We suspect that Norman Mailer was read much more by men than women, with his purported enmity to (or at least genuine unappreciation for) feminism, his frequent incivility to women (which escalated at least once into criminal violence), and the general beastliness of his public persona.
We further suspect that in fact he was not really read all that much, by anyone. The majority of his books were hugely idiosyncratic both in subject and style.
But he wrote a couple of historically great ones: "The Naked and the Dead," in fiction, and "The Armies of the Night," a non-fiction account of American politics during the Vietnam War.
We read both in adolescence, which is probably the best age for appreciating Mailer, or at least for first contact.

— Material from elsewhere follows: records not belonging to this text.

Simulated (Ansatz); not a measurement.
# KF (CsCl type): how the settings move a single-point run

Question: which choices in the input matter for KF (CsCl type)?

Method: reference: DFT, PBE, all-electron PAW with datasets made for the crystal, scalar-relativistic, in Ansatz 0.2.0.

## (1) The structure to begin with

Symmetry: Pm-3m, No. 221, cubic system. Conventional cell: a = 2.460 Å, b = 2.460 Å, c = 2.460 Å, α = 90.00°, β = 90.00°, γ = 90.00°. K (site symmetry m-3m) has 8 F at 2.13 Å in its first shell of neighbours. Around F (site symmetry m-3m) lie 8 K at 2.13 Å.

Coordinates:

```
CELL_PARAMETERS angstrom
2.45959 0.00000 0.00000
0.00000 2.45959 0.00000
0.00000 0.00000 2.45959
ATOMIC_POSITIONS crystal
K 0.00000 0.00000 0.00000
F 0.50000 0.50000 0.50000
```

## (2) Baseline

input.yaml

No one else has mentioned it - why would they - but Mailer created the word "fug" (and its grammatical derivatives) in "The Naked and the Dead" to replace a word he could not get past that era's censors, that he felt was crucial to the veracity of the dialogue of the soldier characters in his book.
We were adolescents. It was the 1970's. We loved it. We loved it more when we found out it was the source of the name of one of our favorite bands, from the Lower East Side. Apparently the Fugs loved it too and found it too funny to not steal.
Audacity to the point of absurdity, frequently, was part of Mailer's style. But so were passion and intellect. He was both a patriot and an anarchist, and we will miss him for that.